St. Andrews and the Highlands

posted September 30, 2010 by Holly Hayes
part of trip: UK + Western Europe 2010

Greetings from Inverness in the Scottish Highlands. It is beautiful here and we've been having a good time. Our journey didn't start off so well, though! Yesterday, from the moment we woke up in Edinburgh until into the evening, it poured down rain. And I mean poured! This was no gentle British mist, but full-on Oregon-style rain. Apparently it hasn't been this bad since April. The rain and wind made photography almost impossible and driving really no fun - lots of standing water on the roads and bad visibility. Added to that, David was coming down with a cold and felt pretty miserable.

Morning in Edinburgh

But we managed to follow through with our plans anyway, which were to leave Edinburgh early and visit St. Andrews on our way north to Inverness. It was very disappointing to have such bad weather in St. Andrews, but on the bright side, David was really happy to find he could get so close to the famous Old Course. We bought a golf umbrella at a shop next to the course and he had a great time watching the golfers (who were all Americans) and walking around the course.


After the course, we walked up to the ruins of St. Andrew's Cathedral and Castle. They are pretty great ruins, overlooking the sea, but it was really hard to take pictures without getting rain on the camera lens, so we only took a few and they aren't that great. Oh, well. Can't win 'em all. There's a bright side to this part, too - during the walk along the coast, we shared a package of cooked salmon slices we'd bought the day before at Marks & Spencer. It was SO GOOD. And it was Scottish salmon, so it seemed fitting to eat it by the ocean.

St Andrews Castle

Martrydom site of George Wishart, Protestant reformer

Ruins of St Andrews Cathedral. I climbed up inside a wall tomb to take this out of the rain!
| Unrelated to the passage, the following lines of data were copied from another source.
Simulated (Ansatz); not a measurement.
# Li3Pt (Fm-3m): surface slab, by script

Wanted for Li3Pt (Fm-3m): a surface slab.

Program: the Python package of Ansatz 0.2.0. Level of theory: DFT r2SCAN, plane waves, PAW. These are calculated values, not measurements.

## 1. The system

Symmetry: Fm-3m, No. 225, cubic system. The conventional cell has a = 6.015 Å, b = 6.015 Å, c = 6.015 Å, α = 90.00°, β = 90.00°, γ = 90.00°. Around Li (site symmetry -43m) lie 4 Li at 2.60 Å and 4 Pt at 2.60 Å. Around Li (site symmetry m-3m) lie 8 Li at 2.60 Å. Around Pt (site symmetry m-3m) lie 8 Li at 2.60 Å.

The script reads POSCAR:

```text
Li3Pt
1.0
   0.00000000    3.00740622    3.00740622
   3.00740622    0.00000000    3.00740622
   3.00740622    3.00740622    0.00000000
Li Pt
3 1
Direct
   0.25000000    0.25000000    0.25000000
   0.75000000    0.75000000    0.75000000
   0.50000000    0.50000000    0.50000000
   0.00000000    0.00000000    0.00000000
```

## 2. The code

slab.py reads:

St Rule's Tower (oldest bit) framed by cathedral arches - with some of the umbrella inadvertently included in the top of the photo! I'll crop that out later.

Happily, there was a cathedral museum with lots of great carved stones, which I could photograph while keeping nice and dry.

We had lingered for longer than planned at St. Andrews and it was still raining hard, so we pretty much just drove straight to Inverness rather than making any stops along the way as we'd expected. The heavy rain lasted for most of the three-hour drive, but then it finally began to slow down and we could see the scenery better. It is definitely beautiful up here.

The rainy drive

Last night we were so tired from the long stressful day of driving, David's cold, and me staying up too late the night before working on a big blog post, that we only managed to find some dinner in downtown Inverness (really terrible burgers and good fries at a pub called Johnny Foxes) and download our photos before going to bed at 8:45!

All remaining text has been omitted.